NICOSIA -- Investing in education in times of crisis will have a positive impact and help build a better Europe, Cyprus Minister of Education and Culture Giorgos Demosthenous noted on Friday, following the conclusion of the Informal Council of EU Ministers of Education, in Nicosia.
European Commissioner for Education, Culture, Multilingualism and Youth, Androulla Vassiliou said from her part that education lies in the centre of EU policies, aiming at boosting employment and growth.
The two-day Informal Council, held on October 4 and 5 in the framework of the Cyprus Presidency of the Council of the EU, focused on the contribution of education in the economic development of member states and the welfare of European citizens, as well as on the problem of illiteracy.
During the two-day session Cypriot Nobel laureate, Professor Christopher Pissarides and Professor Georgios Tsiakalos, member of the High Level Group of Experts on Literacy presented their views to the Council’s participants.
Speaking to the Press after the Council’s conclusion, Demosthenous said that investing in education should remain a key priority.
Outlining the main points in Pissarides’ intervention during yesterday’s session, the Minister noted in particular his reference on the contribution of education in alleviating the repercussions of the financial crisis, while adding that improving its quality should remain a prime objective.
Commissioner Vassiliou referred from her part to the EU’s two main objectives, including the reduction of early school leavers and the increase in the number of higher education graduates.
She noted that 30% of jobs that will be created by 2020 will demand higher skills, asking therefore for higher education graduates.
On the problem of illiteracy, which also concerned the work of the Informal Council, both the Cypriot Minister and the European Commissioner noted its negative impact on society.
Demosthenous said that both the member states and the European Commission will work together in order to decrease illiteracy quotas in Europe, while Vassiliou said that a coordinated action at European level and between member states was necessary, in order to promote best practices in tackling the problem.

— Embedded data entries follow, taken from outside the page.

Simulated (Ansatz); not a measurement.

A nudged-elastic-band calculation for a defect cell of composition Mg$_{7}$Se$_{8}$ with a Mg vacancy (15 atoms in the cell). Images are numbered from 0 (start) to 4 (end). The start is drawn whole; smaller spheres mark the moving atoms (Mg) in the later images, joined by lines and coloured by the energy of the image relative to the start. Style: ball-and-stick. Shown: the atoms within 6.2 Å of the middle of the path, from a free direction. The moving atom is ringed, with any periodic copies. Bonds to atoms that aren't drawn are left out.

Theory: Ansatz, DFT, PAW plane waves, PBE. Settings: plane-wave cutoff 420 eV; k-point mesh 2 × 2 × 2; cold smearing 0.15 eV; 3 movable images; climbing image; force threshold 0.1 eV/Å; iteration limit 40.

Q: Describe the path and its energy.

The European Commissioner said data on illiterate adults were shocking, since the problem affect around 75 mln people and noted that “we must help these people” move on.
Asked on best practices in investments in education during the crisis, the Cypriot Education Minister brought forward the example of Cyprus which advances its own education reform.
“Such investments should not be targeted in times of crisis” if you want to expect short-term and long-term results, Demosthenous added.
Both Demosthenous and Vassiliou also referred to the importance of mobility in education and the Erasmus program, in advancing the quality of education offered in Europe.
The Minister added that he expected Cyprus to benefit from the anticipated increase in the program’s funding.
On another question about lifelong learning in Cyprus, Demosthenous said he expected demand to go up in the next few years.
The Commissioner said from her part that Cyprus’ record remains low in comparison to the target set, foreseeing a participation of 15% of adults in lifelong learning programs, but said that the problem was also widespread elsewhere. (CNA)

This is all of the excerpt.